One of my discussions with Viv reminded me of a blog post which I was tempted to write a very long time ago on the subject of language and dialect.
You will probably know that there are certain words which your average Australian will pronounce completely differently - to the point of having a completely different word for it in some cases. ("Flipflops" being one very memorable word - I get the idea that an Australian would process that as "thongs"???)
It got me thinking about other differences and similarities between different languages.
For example - when Stena Line used to have the safety announcements in the public areas on the ferries between Harwich and Hoek van Holland, they were broadcast in English, German, and Dutch.
I have to admit that the best way to send chills down my spine is to stand me anywhere where an announcement is played which starts with the words "Meinen Damen und Herren". Those three words still carry a hint of an implied threat when I hear them in a deep voice - they used to scare the daylights out of me when I was little.
There is a kind of strange connection between English, Dutch, and German, as far as me and my parents are concerned. All three of us learned those languages in slightly differing orders.
My Mum learned them as Dutch (obviously), German, English.
My Dad learned them as English (obviously), German, Dutch. He worked in Germany before he worked in Holland.

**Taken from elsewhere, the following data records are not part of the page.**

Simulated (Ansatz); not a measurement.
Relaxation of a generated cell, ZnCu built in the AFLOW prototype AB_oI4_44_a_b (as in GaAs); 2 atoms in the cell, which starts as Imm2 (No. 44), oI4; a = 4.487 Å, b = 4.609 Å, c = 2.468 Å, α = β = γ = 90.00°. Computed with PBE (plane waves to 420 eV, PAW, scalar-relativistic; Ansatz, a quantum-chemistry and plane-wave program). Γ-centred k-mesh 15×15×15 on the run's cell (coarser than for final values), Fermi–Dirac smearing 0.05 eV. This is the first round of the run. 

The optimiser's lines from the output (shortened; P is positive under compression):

I heard them as English and Dutch (sometimes simultaneously - and definitely in the same sentence more often than not - especially when my Mum was talking to me as I was growing up) followed by German. The order they appear in as far as me getting any qualifications in them is concerned is - English, German, Dutch. If I had had my way the German would have been ommitted and I would have learned Dutch at school instead.
I have blogged before on the similarities and differences between words in English and Dutch. I may even have blogged about the similarities between the original lyrics of the Dutch national anthem and the German language.
I must admit to feeling slightly more comfortable listening to someone with a "musical" accent - Dutch, Glaswegian, Irish, Welsh, Yorkshire, Norfolk, etc, than a "flat" accent such as London, or RP (Recieved Pronunciation - or "Posh"). This is only because my ears are used to hearing someone's mood in their voice as they speak to me. I suppose that is what comes of hearing a Dutch person as they repeatedly run through the entire spectrum of emotions in both English and Dutch over several years. Trust me - you don't need to understand a word a Dutch person is saying in order to learn what mood they are in - they have a very distinct speech pattern for each mood.
I have written a bit about the differences between some words in both English and Dutch (even when the words are either pronounced the same or use the same letters in exactly the same order with a totally different pronumciation - or even when written and pronounced in exactly the same way).
There is a very famous author whose surname I can guarantee you will mispronounce when you read it. Ready???
The author is Corrie ten Boom.
(This is an even better test than the "Scheveningen" test that the Dutch used to keep the Germans out during the Second World War.)
If you are an English-speaker you probably pronounced the third name as "boom" as in loud noise??? Wrong! It is pronounced to rhyme with "home". (By the way - "Boom" is Dutch for tree.)
Put it this way - my Mum's Maiden name has been known to cause English-speakers a big headache - try to pronounce it for yourself - Hoogendoorn.
Of course there are some English words which have different meanings depending on which county, or even country, you are standing in.
To me (standard English) a "lid" is a covering for the top of a box or a jar. To my friend Deb Maher (a Liverpudlian) a "lid" is a friend. To any of my Dutch friends or relatives a "lid" is a member of a group.
To me (standard English) "drop" is to allow or cause something to fall from your hand, etc. To my Dutch friends and relatives "drop" is licorice (a particularly salty version too).
It is funny how languages can be so different.